ADL SCORM Run-Time Environment - Summary
|There are several key concepts that are introduced in the SCORM Run-Time Environment (RTE) book. The book covers the essential LMS responsibilities for sequencing content objects (SCOs or Assets) during run-time and allowing SCOs to indicate navigation requests. In addition, guidance is offered for providing navigation controls to learners. General subjects discussed include:
- Run-Time Environment Management: Launching of content objects – SCOs and Assets, Management of communications with a SCO, Run-time environment data model management.
- Application Programming Interface (API): LMS API requirements, SCOM communication requirements, communication error conditions) Run-Time.
- Environment Data Model: Data model management and behavior requirements, Data type requirements.

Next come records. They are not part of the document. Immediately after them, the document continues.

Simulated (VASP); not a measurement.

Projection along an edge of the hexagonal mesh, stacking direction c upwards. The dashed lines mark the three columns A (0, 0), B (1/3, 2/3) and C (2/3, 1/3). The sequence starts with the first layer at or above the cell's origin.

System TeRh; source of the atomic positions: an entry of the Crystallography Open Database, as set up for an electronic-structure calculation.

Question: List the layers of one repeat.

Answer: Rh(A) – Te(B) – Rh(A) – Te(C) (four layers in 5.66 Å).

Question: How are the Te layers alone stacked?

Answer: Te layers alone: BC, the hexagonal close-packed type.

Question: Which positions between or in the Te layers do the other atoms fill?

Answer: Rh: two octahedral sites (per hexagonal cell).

SCORM Conceptual Run-Time Environment.
|Managing The Run-Time Environment
As described in the Content Aggregation Model, the SCORM Content Model is made up of three components:
The SCORM CAM describes the characteristics of launchable content objects; SCOs and Assets are the defined content model components that can be launched. Different launching requirements exist depending on the content object’s type. The launching process defines the common way for LMSs to launch content objects to the learner’s Web browser. The procedures and responsibilities for establishing communication between the launched content object and the LMS vary depending on the type of the launched content object.
- Content Organizations
It is the responsibility of the LMS to manage the sequencing between learning activities based on well-defined behaviors and the evaluation of defined sequencing information applied to activities. The progression through learning activities that comprise a particular learning experience may be sequential, nonsequential, user-directed or adaptive, depending on the sequencing information defined and the interactions between a learner and content objects.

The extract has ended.